Monorail Deployment

Deploying a new version to an existing instance

If any step below fails. Stop the deploy and ping Monorail chat.

  1. Prequalify
    1. Check for signs of trouble
      1. go/cit-hangout
      2. Viceroy
      3. go/devx-pages
      4. GAE dashboard
      5. Error Reporting
    2. If there are any significant operational problems with Monorail or ChOps in general, halt deploy.
    3. git pull
    4. gclient sync
  2. Update Schema
    1. Check for changes since last deploy: tail -30 schema/alter-table-log.txt
    2. Copy and paste the new changes into the master DB in staging. Please be careful when pasting into SQL prompt.
    3. Also copy and paste updates to the master DB in the monorail-dev project.
  3. Upload Staging Version
    1. make deploy_staging
  4. Test on Staging
    1. For each commit since last deploy, verify affected functionality still works. Test using a non-admin account, unless you're verifying admin-specific functionality.
  5. Make Live on Staging
    1. Update module besearch to be the live version on staging.
    2. Update the other modules, default and latency-insensitive.
  6. Upload Production Version
    1. make deploy_prod
    2. If you updated the staging schema, disconnect from the staging master DB so that command prompt is not left open in a terminal window.
  7. On console.cloud.google.com, try out the new version using a version specific URL:
    1. Test some of the expected changes.
    2. Add a comment to an issue.
    3. Enter a new issue and CC your personal account.
    4. Verify that you got an email (at the “all” email address specified in settings.py).
    5. Try doing a query that is not cached, then repeat it to test the cached case.
  8. Make Live on Prod
    1. Repeat the same schema changes on the prod database.
    2. Click on a bunch of projects to generate some traffic to the new version.
    3. Split traffic 1% with new version using cookie-based traffic splitting.
      1. Important: Make sure to split traffic for all 3 modules, starting with besearch.
    4. Wait an hour.
    5. If nothing looks off, proceed slowly to 25%, then 100%. Start with besearch each time.
    6. If you updated the prod schema, disconnect from the prod master DB so that command prompt is not left open in a terminal window.
  9. Monitor Viceroy and Error Reporting
    1. Modest latency increases are normal in the first 10-20 minutes
    2. Check /p/chromium updates page.
    3. Chromiumdash, should work after deployment.
  10. Announce the Deployment.
    1. Copy changes since last deploy: git log --oneline .
  11. Add a new row to the Monorail Deployment Stats spreadsheet to help track deploys/followups/rollbacks. It is important to do this even if the deploy failed for some reason.

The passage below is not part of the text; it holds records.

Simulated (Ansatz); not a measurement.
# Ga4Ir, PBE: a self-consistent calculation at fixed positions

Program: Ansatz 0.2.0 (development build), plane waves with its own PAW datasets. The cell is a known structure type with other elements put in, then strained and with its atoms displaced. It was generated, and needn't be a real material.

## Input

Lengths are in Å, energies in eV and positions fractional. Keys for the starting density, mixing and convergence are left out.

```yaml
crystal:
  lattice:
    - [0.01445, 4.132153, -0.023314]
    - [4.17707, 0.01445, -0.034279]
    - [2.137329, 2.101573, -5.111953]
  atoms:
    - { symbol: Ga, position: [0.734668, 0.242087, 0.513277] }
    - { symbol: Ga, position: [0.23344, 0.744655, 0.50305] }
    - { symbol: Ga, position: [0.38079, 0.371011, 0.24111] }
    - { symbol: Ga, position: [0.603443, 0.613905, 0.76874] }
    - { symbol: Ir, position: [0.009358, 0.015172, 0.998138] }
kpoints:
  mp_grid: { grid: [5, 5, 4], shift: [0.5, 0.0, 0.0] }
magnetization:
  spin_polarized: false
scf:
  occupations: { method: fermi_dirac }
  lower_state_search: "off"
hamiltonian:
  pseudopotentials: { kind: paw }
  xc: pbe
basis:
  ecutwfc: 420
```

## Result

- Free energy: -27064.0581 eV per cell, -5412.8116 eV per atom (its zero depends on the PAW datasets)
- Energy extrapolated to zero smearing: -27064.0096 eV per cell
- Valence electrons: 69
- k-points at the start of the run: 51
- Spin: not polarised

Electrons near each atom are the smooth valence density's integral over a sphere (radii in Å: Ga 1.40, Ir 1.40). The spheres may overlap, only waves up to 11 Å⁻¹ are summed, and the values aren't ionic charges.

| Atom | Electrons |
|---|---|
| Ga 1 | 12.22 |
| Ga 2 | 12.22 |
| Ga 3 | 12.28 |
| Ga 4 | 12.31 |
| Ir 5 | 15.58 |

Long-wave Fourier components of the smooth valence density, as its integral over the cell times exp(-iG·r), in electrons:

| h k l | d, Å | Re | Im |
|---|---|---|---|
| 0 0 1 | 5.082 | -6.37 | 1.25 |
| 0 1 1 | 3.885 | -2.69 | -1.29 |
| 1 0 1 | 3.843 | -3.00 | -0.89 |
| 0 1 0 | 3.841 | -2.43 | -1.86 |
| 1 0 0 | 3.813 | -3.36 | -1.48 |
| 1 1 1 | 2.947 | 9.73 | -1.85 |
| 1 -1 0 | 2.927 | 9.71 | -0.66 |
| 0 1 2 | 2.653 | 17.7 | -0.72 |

Creating and deploying a new Monorail instance

  1. Create new GAE apps for production and staging.
  2. Configure GCP billing.
  3. Create new master DBs and 10 read replicas for prod and staging.
    1. Set up IP address and configure admin password and allowed IP addr. Instructions.
    2. Set up backups on master. The first backup must be created before you can configure replicas.
  4. Fork settings.py and configure every part of it, especially trusted domains and “all” email settings.
  5. You might want to also update */*_constants.py files.
  6. Set up log saving to bigquery or something.
  7. Set up monitoring and alerts.
  8. Set up attachment storage in GCS.
  9. Set up spam data and train models.
  10. Fork and customize some of HTML in templates/framework/master-header.ezt, master-footer.ezt, and some CSS to give the instance a visually different appearance.
  11. Get From-address whitelisted so that the “View issue” link in Gmail/Inbox works.
  12. Set up a custom domain with SSL and get that configured into GAE. Make sure to have some kind of reminder system set up so that you know before cert expire.
  13. Configure the API. Details? Allowed clients are now configured through luci-config, so that is a whole other thing to set up. (Or, maybe decide not to offer any API access.)
  14. Gain permission to sync GGG user groups. Set up borgcron job to sync user groups. Configure that job to hit the API for your instance. (Or, maybe decide not to sync any user groups.)
  15. Monorail does not not access any internal APIs, so no whitelisting is required.
  16. For projects on code.google.com, coordinate with that team to set flags to do per-issue redirects from old project to new site. As each project is imported, set it's moved-to field.